Like old Archimedes who was taking a
bath, and splash...

We got the science of physics.

Newton was sitting under the apple
tree, and plop... gravity.

And me? I was casually
waiting for a date...

when my world-moving idea
struck me.

Oh. Am I making
you nervous?

Now that you mention it...
I could wait outside.

But I wouldn't want Mark to get the
idea that I was eager or overanxious.

Well, let us preserve the proprieties,
even at the cost of my sanity.

Then, I could wait upstairs,
but I might not hear the horn.

I don't suppose it would occur to
Mark to come to the door for you.

Daddy, he doesn't even
like to honk twice.

It's a pity.

- Oh, I'm used to it.
- I was feeling sorry for Mark.

- Why?
- 'Cause.

I think that Mark and his
friends are missing a lot.

When I was his age...
In the olden days...

Half the fun of dating was the
challenge, the uncertainty.

We couldn't take a girl for granted.
We had to woo her, pursue her,

be considerate, charming.

- And if you weren't?
- She went out with someone who was.

Yeah, but nowadays
all the boys are like Mark.

I know that customs change,
but I reserve the right...

to feel sorry for the boys who are
missing the excitement of the chase.

Besides, I... I can't help wondering
if anyone really appreciates...

anything that's
too easily come by.

Wasn't that the mating call?

- What are you doing?
- Experimenting.

Now look, just because I
talked about the olden days,

doesn't mean I was suggesting...

I know it doesn't,
but maybe I owe it to poor Mark.

Hi. Hi. Oh, Mark,
you know my father.

- Hi, Mark.
- Hi. Uh...

Aren't you coming
with us? Of course.

Didn't you hear the horn?

Oh, I'm forgetting my things.

I'm gonna make it up to Mark...
For all he's missed.

♪ If you're in doubt
about angels ♪

♪ Being real

♪ I can arrange to change

♪ Any doubts you feel

♪ Wait till you see
my Gidget ♪

♪ You'll want her
for your valentine ♪

♪ You're gonna say
she's all that you adore ♪

♪ But stay away
Gidget is spoken for ♪

♪ You're gonna find
that Gidget is ♪

♪ Mine ♪

Mark got out of the car and walked
all the way to your front door?

I'll bet
he was steaming. I think he enjoyed it.

- It'll never happen again.
- I think all boys would be more polite...
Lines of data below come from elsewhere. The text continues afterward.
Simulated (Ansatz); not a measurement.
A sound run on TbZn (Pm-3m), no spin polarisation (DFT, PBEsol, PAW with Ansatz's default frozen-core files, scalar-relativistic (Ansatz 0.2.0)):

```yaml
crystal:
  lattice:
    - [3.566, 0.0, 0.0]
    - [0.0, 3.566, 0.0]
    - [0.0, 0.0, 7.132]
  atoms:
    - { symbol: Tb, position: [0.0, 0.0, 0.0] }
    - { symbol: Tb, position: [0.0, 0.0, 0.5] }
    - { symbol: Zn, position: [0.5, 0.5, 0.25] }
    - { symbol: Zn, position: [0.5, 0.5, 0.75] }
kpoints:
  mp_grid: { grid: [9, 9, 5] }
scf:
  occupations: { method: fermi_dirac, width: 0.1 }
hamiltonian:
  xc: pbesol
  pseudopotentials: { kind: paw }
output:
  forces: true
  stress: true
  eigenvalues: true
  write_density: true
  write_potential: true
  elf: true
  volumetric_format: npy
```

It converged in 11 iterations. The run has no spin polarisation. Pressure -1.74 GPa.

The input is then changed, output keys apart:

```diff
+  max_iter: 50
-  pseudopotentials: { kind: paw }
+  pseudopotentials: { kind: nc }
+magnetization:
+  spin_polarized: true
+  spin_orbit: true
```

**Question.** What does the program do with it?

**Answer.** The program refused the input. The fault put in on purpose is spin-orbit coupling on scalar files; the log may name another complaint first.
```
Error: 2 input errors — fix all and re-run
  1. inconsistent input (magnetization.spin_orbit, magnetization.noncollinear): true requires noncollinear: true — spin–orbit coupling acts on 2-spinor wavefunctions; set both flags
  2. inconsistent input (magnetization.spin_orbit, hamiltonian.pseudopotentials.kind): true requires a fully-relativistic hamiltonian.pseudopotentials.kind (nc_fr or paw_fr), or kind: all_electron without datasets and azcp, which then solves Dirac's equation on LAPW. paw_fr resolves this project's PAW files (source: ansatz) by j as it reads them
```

if we... if we just expected it.

Pete's idea of being polite is offering
me the first handful of popcorn...

To see if it's too salty.

Chris took off his hat
when he saw me this morning.

You see? He wanted to show me
his new haircut.

Well, I still say if we're not treated the
way we want to be, it's our own faults.

Oh, men and women
are supposed to be equal.

- We're not statues up on pedestals.
- We're more like pals.

Hi, Pete.
Why the big rush? Hi, girls.

Today's the day they got
garlic bread at the cafeteria.

You're rushing the wrong way.

Yeah, but I gotta go
to the library first.

Oh, so do I. Great. Then you won't mind
taking those for me, right?

Well, I... Thanks a million, Janie.
You're a real pal.

Hello, equality. You were right.

We're not statues
up on pedestals.

We aren't even at eye level.

Oh!
Oh!

- Hey, let me help you.
- - Oh, that's very sweet of you, Ted.

Looks like you've got
half the library.

Well, yeah, I have to return 'em.
Then you won't mind one more.

I have to get to the cafeteria
for the garlic bread.

You can't really be mad at them.

Well, if I try... Oh, they just
don't know any better.

And who's
gonna teach them? Gimme the books.

Hey, I just saw Pete and Ted.

They said you were taking a big
stack of books to the library.

So, right away, I thought... You thought
you'd rush over and offer to do it for us.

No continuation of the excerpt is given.